Anyone who’s ever relied on public transportation knows that waiting can be the worst part. Even with apps that provide arrival estimates, riders can still find themselves at a loss—straining their eyes in hopes of seeing train lights in the distance, or furiously checking phones while wondering what on earth is holding up a delayed bus.

But a new study suggests that the feelings of frustration associated with waiting can differ significantly depending on how gross a station is, and that simple improvements could make that maddening wait time seem much shorter.

The paper’s authors, Marina Lagune-Reutler, Andrew Guthrie, Yingling Fan, and David Levinson, of the University of Minnesota, collected over 800 survey responses at 36 transit stops around the Twin Cities region, recording both how long the wait times were and how long the riders perceived them to be.

In general, they found that riders typically overestimate shorter wait times and underestimate longer wait times (i.e. riders who waited for about two minutes felt like they’d waited for five, but riders who waited for 10 minutes felt like they’d only stood around for nine.)

But that general principle was beholden to some pretty powerful external factors: Riders who waited at stops where there was lots of pollution and traffic significantly overestimated their wait times. The effect was especially pronounced for those who were waiting for longer than five minutes, with those who waited for their rides for 10 minutes in areas that they felt were noisier and dirtier reporting that they had waited for over 12 minutes. Researchers also found a simple mitigating factor: trees. According to the data, the presence of mature trees helped make wait times feel less painful, for both short and long waits, and even in areas where other negative factors were present.

Coping with tardy, inefficient, and dilapidated transit is the reality of commuters in many of America’s major metro areas. And in some places, things seem to be getting worse, not better. For instance train delays increased 45 percent between 2013 and 2014 in New York City. And in Washington D.C., delays increased by 2 percent during the same period.

The troubles of these systems are not a secret. Nevertheless it can still be incredibly difficult to raise money for improving public-transit infrastructure. Part of the problem is that historically, a pretty large share of Americans have used cars to get around. That means major improvements to public transit systems have taken a backseat to roads, which in turn makes public transportation a less efficient and appealing option for those who have other commuting options. The result is a vicious cycle, where the lack of investment discourages participation by more affluent residents who have the option of using other methods of transportation, which then leads to the argument that not enough people use public transportation to invest in significant infrastructure upgrades—leaving poorer residents to make due with woefully inadequate transit systems.
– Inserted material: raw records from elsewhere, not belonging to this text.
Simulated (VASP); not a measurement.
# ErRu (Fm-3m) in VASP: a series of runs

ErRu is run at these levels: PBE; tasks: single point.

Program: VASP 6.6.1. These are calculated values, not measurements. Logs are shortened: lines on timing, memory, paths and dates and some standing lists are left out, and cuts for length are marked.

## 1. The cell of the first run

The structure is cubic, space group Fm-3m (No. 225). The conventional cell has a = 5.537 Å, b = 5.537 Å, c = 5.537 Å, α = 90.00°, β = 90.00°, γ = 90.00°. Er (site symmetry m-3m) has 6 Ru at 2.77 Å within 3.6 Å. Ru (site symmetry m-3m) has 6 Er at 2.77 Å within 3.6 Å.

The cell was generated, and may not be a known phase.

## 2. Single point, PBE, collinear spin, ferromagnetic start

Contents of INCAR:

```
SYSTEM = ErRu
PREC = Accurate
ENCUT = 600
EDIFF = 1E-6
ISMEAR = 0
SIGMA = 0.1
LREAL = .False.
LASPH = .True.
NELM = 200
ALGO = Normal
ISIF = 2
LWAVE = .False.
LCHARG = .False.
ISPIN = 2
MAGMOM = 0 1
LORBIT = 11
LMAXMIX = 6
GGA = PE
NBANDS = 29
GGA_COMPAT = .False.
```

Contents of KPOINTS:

But the safety, cleanliness, and general improvement of public transportation is becoming more important, especially as the number of Americans relying on their cars for transportation stagnates after decades of climbing higher and higher.

Share of Americans Commuting by Car


According to Census data, about 85.5 percent of commuters drove to work in 2013, that’s actually down from more than 87 percent in 2000. Among the urban 25-to-29 population, car commutes declined 4 percentage points between 2006 and 2013, and use of public transportation has increased among this age demographic by nearly 2 percentage points during the same period.

That means that improving the experience of public transit could become a more mainstream issue. And while major infrastructure upgrades may take more time and money, improving the experience of public transportation could start with something as simple as sprucing up aging and dilapidated stops, increasing their safety, and adding trees and greenery. It might not make the wait shorter, but it’s a start.